Barrett Co. v. Koppers Co.

Decision Date09 November 1927
Docket Number3518.,No. 3517,3517
Citation22 F.2d 395
PartiesBARRETT CO. et al. v. KOPPERS CO. et al. KOPPERS CO. et al. v. BARRETT CO. et al.
CourtU.S. Court of Appeals — Third Circuit

R. T. M. McCready, of Pittsburgh, Pa. (W. B. Morton, of New York City, of counsel), for Barrett Co.

Byrnes, Stebbins & Parmelee, of Pittsburgh, Pa. (George E. Stebbins, of Pittsburgh, Pa., and Henry Love Clarke, of Baltimore, Md., of counsel), for Koppers Co.

Before BUFFINGTON, WOOLLEY, and DAVIS, Circuit Judges.

WOOLLEY, Circuit Judge.

The invention in controversy is a process for the manufacture of artificial resin whose novel feature is the addition of an intermediate step to the previously known polymerization process involving an acid treatment and distillation whereby certain impurities which affect the color of the resin are removed. Marc Darrin conceived and reduced the invention to practice on July 1, 1918, and filed an application for a patent on September 6 of the same year. On March 16, 1919, patent No. 1,297,328 issued to his assignee, the K. Koppers Company, one of the defendants in this action.
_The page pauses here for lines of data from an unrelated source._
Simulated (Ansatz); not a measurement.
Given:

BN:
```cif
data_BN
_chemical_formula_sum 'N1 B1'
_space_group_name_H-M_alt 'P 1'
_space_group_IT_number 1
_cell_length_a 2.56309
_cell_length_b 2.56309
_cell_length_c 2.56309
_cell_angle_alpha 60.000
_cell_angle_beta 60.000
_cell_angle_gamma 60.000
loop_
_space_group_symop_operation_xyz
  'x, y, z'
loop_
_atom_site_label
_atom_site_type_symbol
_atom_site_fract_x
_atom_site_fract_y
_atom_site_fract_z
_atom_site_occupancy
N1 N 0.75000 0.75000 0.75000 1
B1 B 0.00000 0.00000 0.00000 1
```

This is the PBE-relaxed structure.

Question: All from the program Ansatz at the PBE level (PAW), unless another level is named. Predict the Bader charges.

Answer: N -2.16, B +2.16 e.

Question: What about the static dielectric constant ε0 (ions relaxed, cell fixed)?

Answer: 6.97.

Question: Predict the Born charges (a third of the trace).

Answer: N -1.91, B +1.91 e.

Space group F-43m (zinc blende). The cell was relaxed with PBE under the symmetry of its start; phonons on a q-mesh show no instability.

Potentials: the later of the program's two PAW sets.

On May 6, 1919, Clark M. Dennis filed an application for a patent for the same invention covered by six claims which he had copied from the Darrin patent. The Patent Office declared an interference on six counts framed upon those claims. In the interference Dennis and the Barrett Company, a corporation to which he had assigned his rights in his patent application, claimed that he had conceived the invention and had, in the laboratory, reduced it to practice in the latter part of the year 1916, but expressly refused to disclose and to allow their witnesses to answer questions which would disclose subsequent commercial practices. Regarding Dennis' laboratory work merely as experiments and having nothing more before them to show actual reduction to practice, the Examiner of Interferences and then the Board of Examiners in Chief and finally the Commissioner of Patents all found that Dennis was first to conceive the invention but last to reduce it to practice, and, accordingly, awarded priority to Darrin. On appeal the Court of Appeals of the District of Columbia was of the same opinion and affirmed the decision of the last Patent Office tribunal. Then the Barrett Company and Dennis brought this action in the District Court under section 4915, R. S. (35 USCA § 63; Comp. St. § 9460) praying that the Commissioner of Patents be directed to issue to them, as inventor and assignee respectively, a patent on the Dennis application.

The record in the instant case consists of the record in the case before the Court of Appeals of the District of Columbia and, in addition, evidence of commercial practices to show actual reduction to practice through the year 1917 following the laboratory experiments of 1916 and for a year before Darrin's claimed date, the very subject-matter concerning which, at the interference hearings, witnesses for the Dennis application were asked questions and the Barrett Company forbade them to answer. The learned trial court held that the Barrett Company and Dennis were estopped to present this evidence for the purpose of overcoming the evidential effect of the decision of the Court of Appeals of the District of Columbia under the doctrine of Morgan v. Daniels, and, first dismissing the plaintiffs' bill, found on a counterclaim pleaded by the defendants that certain claims of the Darrin patent were valid and infringed and awarded an accounting but refused an injunction. Both parties appealed, the defendants solely on the court's refusal to issue an injunction against future infringement by the plaintiffs.

Although at the argument on appeal several shadowy issues were raised, we shall confine our discussion and decision to the one question; whether the plaintiffs by withholding evidence at the interference proceeding which was then in their possession and control are estopped to present that evidence in this action to overcome the decision of the Court of Appeals and thereafter obtain a patent. As there are no precedents directly or remotely bearing on this question, we shall decide it on principle.

Experience has shown that two men wholly unknown to each other may at different times make the same invention. Certainly both are not entitled to patents, for a patent issues only to the first and original inventor. To meet such a case the law specifically provides a forum and a proceeding for hearing and deciding which was the first and original inventor and which, therefore, is entitled to a patent. Of such a proceeding Dennis availed himself when he applied for a patent and copied in his application claims of the Darrin patent already issued. As he intended, that created a situation...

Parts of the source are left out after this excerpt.